Controversial claims that Leonardo da Vinci, Rembrandt and other great artists "cheated" by resorting to optical drawing aids have been dismissed by international scientists.

David Hockney, the leading British painter, has split the art world with his theory that prominent Renaissance artists employed a battery of devices such as the camera obscura to help them create their masterpieces, instead of drawing freehand.

Hockney's book Secret Knowledge infuriated traditional art historians, but it topped the bestseller list for weeks and formed the basis of television documentaries in Britain and the United States.

He claims that from the 1420s onwards, artists used mirrors, lenses and the camera obscura (which creates shadow images through a pin-hole or small lens). Images were projected on to canvas which the artists then traced - assisting in the development of realism and perspective.
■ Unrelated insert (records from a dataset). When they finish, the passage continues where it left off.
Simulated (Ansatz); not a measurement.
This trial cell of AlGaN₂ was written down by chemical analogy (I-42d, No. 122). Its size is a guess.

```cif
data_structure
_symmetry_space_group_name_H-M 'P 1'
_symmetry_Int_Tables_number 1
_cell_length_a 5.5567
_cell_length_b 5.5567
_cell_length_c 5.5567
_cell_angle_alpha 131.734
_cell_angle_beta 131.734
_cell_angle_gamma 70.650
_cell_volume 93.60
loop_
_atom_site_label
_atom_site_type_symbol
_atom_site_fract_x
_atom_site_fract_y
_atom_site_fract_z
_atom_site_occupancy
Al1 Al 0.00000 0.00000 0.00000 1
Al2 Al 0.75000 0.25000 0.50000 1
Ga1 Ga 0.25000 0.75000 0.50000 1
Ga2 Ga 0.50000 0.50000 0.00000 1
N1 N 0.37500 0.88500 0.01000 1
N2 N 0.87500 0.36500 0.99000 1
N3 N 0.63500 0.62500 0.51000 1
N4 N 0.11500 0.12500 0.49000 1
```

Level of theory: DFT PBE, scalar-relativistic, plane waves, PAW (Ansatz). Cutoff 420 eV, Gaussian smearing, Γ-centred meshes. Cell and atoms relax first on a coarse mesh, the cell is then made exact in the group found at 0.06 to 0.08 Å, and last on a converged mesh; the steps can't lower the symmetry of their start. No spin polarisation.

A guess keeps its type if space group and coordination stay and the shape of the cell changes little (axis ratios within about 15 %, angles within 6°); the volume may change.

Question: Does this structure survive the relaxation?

Now, though, a scientist and art historian at Stanford University in California has produced computer analysis showing that in key instances the claims cannot be true.

Dr David Stork says that, for example, Georges de la Tour could not have achieved the dark, shadow-filled Christ in the Carpenter's Studio (1645) using lenses unless there had been full natural light or many hundreds of candles. Yet computer analysis of the light and shade shows that this could not have been the case.

Dr Stork, a prominent critic of Hockney's theories, said: "What really gets my goat is that the documentaries that came out at the time presented Hockney's findings as having been proved. They just weren't."

Last week the British artist got a further battering from German historians. Hockney claimed in his book that the final version of Jan van Eyck's 1435 portrait of Niccolo Albergati was almost certainly copied from an original sketch using a lens. But the Dresden Museum of Prints believes that unexplained pin-pricks in the canvas show that Van Eyck probably used an old- fashioned pair of compasses.

Brian Sewell, art critic for the London Evening Standard, is not surprised by the findings: "Secret Knowledge is one of the most dangerous books in the last half century. I'm appalled that the art students I regularly correspond with have swallowed his thesis hook, line and sinker. It was only published because of David's popularity, not the quality of the scholarship."

But Sir Roy Strong, former director of the National Portrait Gallery, said: "These academics love controversies - it's what keeps them in work. The fact is that the use of optics doesn't detract from the skill of the old masters. Holbein sometimes used lenses to paint miniatures, but he was also a genius with total visual recall."

David Hockney remains unimpressed by the criticisms. He said: "They're nit-picking. The pin pricks could be a form of notation that Van Eyck was using. As for Stork, he's a scientist who has made a career out of criticising my ideas. He's milking it for any publicity he can get. It doesn't undermine what I'm saying.

"I am a bit surprised that people have gotten so carried away with it all." He will shortly be publishing a paperback version of his book.